Materiality is the magnitude of misstatements in the consolidated financial statements that, individually or in aggregate, makes it probable that the economic decisions of a reasonable knowledgeable user of the consolidated financial statements may be influenced. We consider quantitative and qualitative factors in (i) planning the scope of our audit work and in evaluating the results of our work; and (ii) to evaluate the effect of any identified misstatements in the consolidated financial statements.
We communicate with those charged with governance of the Company and such other entities included in the consolidated financial statements of which we are the independent auditors regarding, among other matters regarding, among other matters, the planned scope and timing of the audit and significant audit findings, including any significant deficiencies in internal control that we identify during our audit.

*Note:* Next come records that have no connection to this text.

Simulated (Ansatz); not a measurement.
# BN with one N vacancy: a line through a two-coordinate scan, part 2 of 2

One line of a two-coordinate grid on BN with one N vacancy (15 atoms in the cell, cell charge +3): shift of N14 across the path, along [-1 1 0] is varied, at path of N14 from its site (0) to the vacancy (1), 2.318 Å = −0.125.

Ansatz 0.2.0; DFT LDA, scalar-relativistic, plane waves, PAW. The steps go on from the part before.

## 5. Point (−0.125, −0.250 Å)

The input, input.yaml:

We also provide those charged with governance with a statement that we have complied with relevant ethical requirements regarding independence, and to communicate with them all relationships and other matters that may reasonably be thought to bear on our independence, and where applicable, related safeguards.
Other Matters
-
a. We did not audit the financial statements and other financial information, in respect of one associate company whose financial statements and financial information reflects share of total net profit after tax of Rs. 612.73 lakhs and share of total comprehensive income of Rs. 617.44 lakhs for the year ended March 31, 2023, as considered in these consolidated financial statements. These financial statements and other information have been audited by the other auditor whose independent auditor’s report, financial statements and other information have been furnished to us by the management. And our opinion in so far as it relates to this associate is based solely on the report of the other auditor.
-
b. We did not audit the financial statements and other financial information, in respect of one joint venture whose financial statements and financial information reflects share of total net profit after tax of Rs. 149.21 lakhs and share of total comprehensive income of Rs. 148.80 lakhs for the year ended March 31, 2023, as considered in these consolidated financial statements. These financial statements and other information have been audited by the other auditor whose independent auditor’s report, financial statements and other information have been furnished to us by the management. And our opinion in so far as it relates to this joint venture is based solely on the report of the other auditor.
Our opinion on the consolidated financial statements, and our report on Other Legal and Regulatory Requirements below, is not modified in respect of the above matters with respect to our reliance on the work done and the reports of the other auditors.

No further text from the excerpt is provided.